EU needs an elected leader: Blair

EUROPE needs an elected president with a democratic mandate to drive sweeping reforms and give the EU leadership standing on the world stage, Tony Blair says.

THE former British prime minister warned yesterday that the European Union risked losing out to the economic and military might of China, Brazil and India.

The popular consent enjoyed by a directly elected president of Europe — chosen by an electorate of more than 386 million from 27 countries — would give the EU clear leadership and enormous authority on the world stage, Mr Blair said. The post would represent a seismic development in the 50-year history of the EU and pave the way for sweeping economic reforms, including collaboration over tax policies.

“The rationale for Europe today is about power, not peace,” Mr Blair told The Times of London in an interview to mark the publication of the paperback edition of his autobiography.

Mr Blair set out five areas where the EU should forge closer links to “make us more powerful as a unit”: tax policy and fundamental reform of the social model; completion of the single market; forging a common energy policy; a common defence policy; and a common immigration and organised crime policy.

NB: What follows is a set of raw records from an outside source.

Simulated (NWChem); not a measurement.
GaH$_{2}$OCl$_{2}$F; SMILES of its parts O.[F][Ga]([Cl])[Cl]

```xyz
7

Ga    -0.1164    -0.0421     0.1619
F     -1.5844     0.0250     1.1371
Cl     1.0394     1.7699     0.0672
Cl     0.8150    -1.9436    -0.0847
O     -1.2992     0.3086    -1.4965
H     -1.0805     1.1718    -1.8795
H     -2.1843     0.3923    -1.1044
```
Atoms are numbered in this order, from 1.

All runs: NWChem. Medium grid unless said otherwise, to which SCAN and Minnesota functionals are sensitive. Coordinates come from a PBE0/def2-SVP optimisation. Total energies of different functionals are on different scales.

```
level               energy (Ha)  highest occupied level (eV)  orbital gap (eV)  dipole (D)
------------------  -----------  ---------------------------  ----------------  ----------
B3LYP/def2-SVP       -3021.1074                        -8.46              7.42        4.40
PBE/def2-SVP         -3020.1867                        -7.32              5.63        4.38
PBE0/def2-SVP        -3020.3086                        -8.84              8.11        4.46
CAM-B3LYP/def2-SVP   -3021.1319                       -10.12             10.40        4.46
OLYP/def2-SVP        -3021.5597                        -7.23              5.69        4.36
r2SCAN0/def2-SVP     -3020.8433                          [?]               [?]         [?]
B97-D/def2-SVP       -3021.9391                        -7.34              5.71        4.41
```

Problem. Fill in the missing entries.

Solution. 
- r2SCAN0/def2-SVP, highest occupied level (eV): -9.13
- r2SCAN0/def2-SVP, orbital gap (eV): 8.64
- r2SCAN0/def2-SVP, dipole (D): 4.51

The former Labour leader also said the success of the Arab Spring was hanging in the balance and the West should prepare a massive and enduring economic support package akin to the European Marshall Plan of 1948 for states that embraced democracy. The Gaddafi regime was crumbling, but the allies faced a big task to rebuild Libya.

He said Labour leader Ed Miliband should embrace entrepreneurs and enterprise, be sceptical of the “Blue Labour” embrace of nostalgia and avoid the temptation to move the party to the Left.

Deputy Prime Minister Nick Clegg, leader of the Liberal Democrats, “seems a perfectly nice guy”, but there was a question about the durability of the ruling coalition with Conservatives, Mr Blair said.

“The problem (for the Lib Dems) is that it’s very hard to fight three elections to the Left of Labour and then end up in a Tory government.”

Mr Blair conceded a directly elected EU president had “no chance of being accepted at the present time”. But the British and Europeans needed to wake up to the growing economic powers of countries such as Indonesia, Brazil and China. “We won’t have the weight and influence a country like Britain needs unless we’re part of that European power as well,” he said. “Europe has a fantastic opportunity, but only if it’s prepared to reform and change radically.”

Mr Blair’s proposal would give a European president the largest electoral mandate in the world. At present, there is the President of the European Council, the Belgian Herman Van Rompuy, who was chosen by member governments of the EU. Mr Blair, ironically, was for a long time seen as a candidate for the position.

Mr Blair said voters had little love for the European Parliament, the one democratically elected EU body. Electing a president would give European citizens more of an affinity with the EU, he said.

“For Europe, the crucial thing is to understand that the only way that you will get support for Europe today is not on the basis of a sort of post-war view that the EU is necessary for peace.

“For my children’s generation, that is just a bizarre argument. They don’t see that as a real threat, that European nations will go to war with each other.

“But what they can understand completely is that in a world in particular in which China is going to become the dominant power of the 21st century, it is sensible for Europe to combine together, to use its collective weight in order to achieve influence.

“And the rationale for Europe today therefore is about power, not peace.”